Subject to certain qualifications, each party has agreed to use its reasonable best efforts to consummate the Merger, including to obtain the required regulatory approvals for the transaction, and Delta has agreed, if required to resolve or eliminate any impediments or objections that may be asserted with respect to the Merger, to certain commitments relating thereto.

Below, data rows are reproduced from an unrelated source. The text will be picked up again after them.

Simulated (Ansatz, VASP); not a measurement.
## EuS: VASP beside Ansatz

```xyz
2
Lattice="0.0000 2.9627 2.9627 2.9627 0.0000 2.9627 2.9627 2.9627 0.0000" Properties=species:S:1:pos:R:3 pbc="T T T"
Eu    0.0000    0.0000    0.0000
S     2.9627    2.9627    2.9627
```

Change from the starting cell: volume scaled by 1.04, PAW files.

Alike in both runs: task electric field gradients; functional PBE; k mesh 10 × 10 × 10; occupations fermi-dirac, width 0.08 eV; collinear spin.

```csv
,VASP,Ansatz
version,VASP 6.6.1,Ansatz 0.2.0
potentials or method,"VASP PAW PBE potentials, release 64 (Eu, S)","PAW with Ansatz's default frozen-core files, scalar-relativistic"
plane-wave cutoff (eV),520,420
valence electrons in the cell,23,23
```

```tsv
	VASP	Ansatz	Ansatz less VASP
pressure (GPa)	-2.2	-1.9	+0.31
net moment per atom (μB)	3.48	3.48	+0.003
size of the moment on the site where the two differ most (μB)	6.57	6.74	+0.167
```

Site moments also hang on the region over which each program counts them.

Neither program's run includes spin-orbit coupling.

Termination; Termination Fees
The Merger Agreement contains customary provisions giving each of Dick’s and the Company the right to terminate the Merger Agreement under certain circumstances. Subject to certain limitations, either party may terminate the Merger Agreement (i) by mutual written consent of Dick’s and the Company, (ii) if the Merger is not consummated on or before May 15, 2026, subject to two extensions of three months each (the “Outside Date”) if on such date all of the closing conditions except those relating to regulatory approvals have been satisfied or waived, or (iii) if any Governmental Entity issues a final and non-appealable order, or a law is in effect, permanently preventing or prohibiting the Merger. Subject to certain limitations, the Company may terminate the Merger Agreement, (i) if there has been a breach by Dick’s or Merger Sub of any representation, warranty, covenant or agreement contained in the Merger Agreement to the extent such breach would result in the failure of a closing condition (subject to a 30-day cure period) or (ii) prior to obtaining the Company Shareholder Approval, in order to effect a Change of Recommendation and enter into a Superior Proposal. Subject to certain limitations, Dick’s may terminate the Merger Agreement, (i) if the Company breaches, violates or fails to perform any representation, warranty, covenant or agreement in the Merger Agreement to the extent such breach would result in the failure of a closing condition (subject to a 30-day cure period), (ii) prior to obtaining Company Shareholder Approval, a Change of Recommendation has occurred or if the Company materially breaches certain of its obligations related to the non-solicitation of alternative business combination proposals, the filing of the Proxy Statement and the holding of the Company Shareholders’ Meeting, or (iii) if the Company Shareholders’ Meeting shall have concluded and the Company Shareholder Approval was not obtained.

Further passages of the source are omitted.